The debate on marriage equality has been “resolved”, the resources and Northern Australian minister, Matthew Canavan, has said after Peter Dutton’s attack on chief executives supporting the still unlegislated social reform.
Canavan cited Malcolm Turnbull’s reiteration of support for the plebiscite on Friday, a further sign that a push by Liberal moderates who support a free vote on marriage equality has so far failed to convince their colleagues.
Senior moderate Liberals including Julie Bishop and Simon Birmingham have defended the CEOs right to have their say, and Birmingham rebuked Dutton on Sunday by calling for members to express their views in the party room.
This week a group of 30 chief executives signed a letter organised by Australian Marriage Equality urging Turnbull to legislate for same-sex marriage.
On Saturday Dutton singled out the Qantas chief executive, Alan Joyce, accusing him of using the company’s brand to push his personal view on equality.
On Sunday, the Daily Telegraph reported conservatives were rallying to block a push by a group of up to 12 Liberal moderates to write to Turnbull calling for reconsideration of marriage equality before the budget.
Asked about the moderates’ claim resolving the marriage issue would clear the air to talk about budget issues, Canavan told the ABC’s Insiders program on Sunday the argument was “unusual” because the government should focus on jobs, energy and childcare.
“There’s lots to do and the Coalition’s position on the marriage question is very clear: we think the Australian people deserve a say.”
He said of the plebiscite’s defeat in the Senate, “that was rejected by the parliament late last year”, and labelled the renewed push a “massive diversion”.

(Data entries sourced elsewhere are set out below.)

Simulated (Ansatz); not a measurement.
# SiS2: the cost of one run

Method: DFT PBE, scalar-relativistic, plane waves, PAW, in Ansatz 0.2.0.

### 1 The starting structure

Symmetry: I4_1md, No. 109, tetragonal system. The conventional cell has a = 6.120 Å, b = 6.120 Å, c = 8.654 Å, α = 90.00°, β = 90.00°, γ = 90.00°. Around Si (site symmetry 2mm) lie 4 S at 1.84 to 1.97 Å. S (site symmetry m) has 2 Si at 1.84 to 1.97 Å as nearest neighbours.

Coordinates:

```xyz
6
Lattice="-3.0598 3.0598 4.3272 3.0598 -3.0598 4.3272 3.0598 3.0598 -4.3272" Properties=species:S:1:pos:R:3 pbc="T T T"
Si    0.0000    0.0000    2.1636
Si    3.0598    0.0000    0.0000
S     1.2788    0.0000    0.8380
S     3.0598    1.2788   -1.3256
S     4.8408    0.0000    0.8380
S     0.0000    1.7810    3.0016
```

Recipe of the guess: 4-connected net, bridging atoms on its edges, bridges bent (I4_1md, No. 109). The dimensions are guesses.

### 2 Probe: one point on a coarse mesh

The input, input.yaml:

“[The prime minister] has been very clear in his views on the matter,” he said. “We’ve been very clear as a party. We had a very respectful debate on this matter a couple of years ago and it’s resolved as far as the Coalition is concerned.”
Canavan said he would like to see more “respect” in the debate, saying unspecified people had shown “a level of contempt for those with a different view”.
He rejected the idea in their CEOs’ letter that continuing to block a free vote would be bad for business, citing the fact that Australia’s biggest trading partners in Asia would not legislate same-sex marriage “any time soon”.
Asked about Dutton’s comments at a press conference on Sunday, Birmingham said that “throughout history business leaders have often step ahead of legislators in support of reforms to gender equity or racial equity”.
“I see no reason why business leaders won’t do the same when it comes to same-sex marriage.”
Birmingham said the government’s priority was childcare but “individual members are free to raise any topic at any time and we are more than capable of walking and chewing gum at the same time”.
“I would also prefer that everything is conducted in the partyroom, but in the end, people are free to express views, and argue their case.”
He added that “any such issues” with marriage equality would be worked out in the party room.
On Sky News on Sunday the health minister, Greg Hunt, who supports marriage equality, reiterated his support for a plebiscite.
“I disagree with those that seek to deny the Australian population a say,” he said. “I respect their views, I respect their right to their views. But it’s a slight perversity that some would say only the elite can participate in the debate ... and we can’t trust the population.”
Hopes for marriage equality were boosted in February by a consensus Senate committee report on ways to improve the government’s exposure draft same-sex marriage bill to better balance the right to equality and protections for freedom of religion.
But momentum on the issue has stalled since then, although Liberal moderates are still reserving the right to raise the issue in the party room.
On Monday his fellow Liberal moderate MP Tim Wilson told Sky News that, although the Coalition took the plebiscite policy to the election, the former prime minister Tony Abbott had also said that the 44th parliament would be the last to be bound on same-sex marriage.
“The question is going to eventually be, the conversation we’re going to need to have [is] around what ... policy is taken to the next election but I don’t think now is the time for that conversation,” he said.
On Sunday, the opposition leader, Bill Shorten, said it was a bit much for Dutton to accuse companies of bullying people over marriage equality.
“Mr Turnbull, I know, supports a vote in parliament on marriage equality but he just lacks the ticker to confront the bullies of the right wing of the Liberal party,” he told reporters in Sydney.